January 26, 2001
United States Attorney Thomas L. Strickland and Stanley M. Vann, Special Agent In Charge, IRS Criminal Investigation, Denver Field Office, announced that JOSEPH LEWIS HERNANDEZ, of Las Vegas, Nevada, was found guilty late yesterday of filing false claims to the United States after a four day trial by jury in front of U.S. District Judge Edward Nottingham. HERNANDEZ was named in a 13 count indictment by a federal grand jury in Denver on February 25, 1999 for filing false claims with the Internal Revenue Service. HERNANDEZ was found guilty on 12 of the 13 counts and could be sentenced up to five years imprisonment and fined up to $250,000.00 for each of the counts of conviction.
According to the indictment, HERNANDEZ, then a resident of Denver, Colorado, allegedly filed or aided and abetted in filing 13 false claims involving the preparation of false U.S. Individual Income Tax Returns, Forms 1040, 1040EZ, and 1040A, for the years 1990 through 1993. The returns were filed with the United States Treasury Department, through the Internal Revenue Service, claiming over $24,000 in tax refunds.
According to Stanley Vann, SAC, Denver Field Office, IRS Criminal Investigation, "Prosecution of violations of the internal revenue laws serves to deter others, fosters voluntary compliance with the nation's tax laws, and increases the public confidence of conscientious taxpayers that the Service prosecutes violators."

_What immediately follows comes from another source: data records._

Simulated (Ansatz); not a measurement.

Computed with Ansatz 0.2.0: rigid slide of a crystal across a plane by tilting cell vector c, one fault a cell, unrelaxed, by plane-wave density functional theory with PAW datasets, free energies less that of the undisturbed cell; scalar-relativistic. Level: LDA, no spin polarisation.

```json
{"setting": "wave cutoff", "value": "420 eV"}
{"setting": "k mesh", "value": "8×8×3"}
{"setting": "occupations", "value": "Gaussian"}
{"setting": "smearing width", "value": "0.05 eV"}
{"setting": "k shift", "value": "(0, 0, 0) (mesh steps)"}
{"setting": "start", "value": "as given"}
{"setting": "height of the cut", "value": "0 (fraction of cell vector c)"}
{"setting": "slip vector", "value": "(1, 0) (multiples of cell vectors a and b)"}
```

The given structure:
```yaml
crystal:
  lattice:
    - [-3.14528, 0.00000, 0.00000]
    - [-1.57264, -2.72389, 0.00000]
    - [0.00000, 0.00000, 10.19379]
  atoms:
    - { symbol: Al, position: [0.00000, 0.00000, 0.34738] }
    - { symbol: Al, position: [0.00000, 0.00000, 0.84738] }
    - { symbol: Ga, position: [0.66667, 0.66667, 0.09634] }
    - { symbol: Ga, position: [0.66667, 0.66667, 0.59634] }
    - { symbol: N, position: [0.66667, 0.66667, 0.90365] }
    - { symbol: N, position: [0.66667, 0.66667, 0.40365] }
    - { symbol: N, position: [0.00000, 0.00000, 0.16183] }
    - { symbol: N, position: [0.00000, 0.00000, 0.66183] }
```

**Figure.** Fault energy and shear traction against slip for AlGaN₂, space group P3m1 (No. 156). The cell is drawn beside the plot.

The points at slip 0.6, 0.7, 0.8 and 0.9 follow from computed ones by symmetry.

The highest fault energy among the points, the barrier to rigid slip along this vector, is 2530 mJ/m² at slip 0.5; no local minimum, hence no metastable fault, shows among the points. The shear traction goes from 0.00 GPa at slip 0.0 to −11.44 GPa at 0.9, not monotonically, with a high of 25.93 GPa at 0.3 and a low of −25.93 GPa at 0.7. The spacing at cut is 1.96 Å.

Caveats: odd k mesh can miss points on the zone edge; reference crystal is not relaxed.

Vann went on to say "the jury's pronouncement of guilty in this case is the result of the 'IRS Questionable Refund Program' administered by the IRS Criminal Investigation to combat the filing of false tax refund claims."
The Questionable Refund Program (QRP) is a nationwide program established in January of 1977. The QRP was designed to identify fraudulent returns, stop the payment of fraudulent refunds, and to refer identified fraudulent refund schemes to CI field offices. While the primary focus is on individual tax returns, business tax returns are also reviewed under the QRP. Since its inception, the QRP has detected over $1.4 billion in fraudulent refunds. In addition, QRP has been responsible for the identification of substantial abuses in other programs that has resulted in the savings of hundreds of millions of dollars from fraudulent schemes in abusive tax shelters and fraudulent claims for Earned Income Tax Credit (EITC).
Kenneth Harmon, Assistant United States Attorney, prosecuted the case.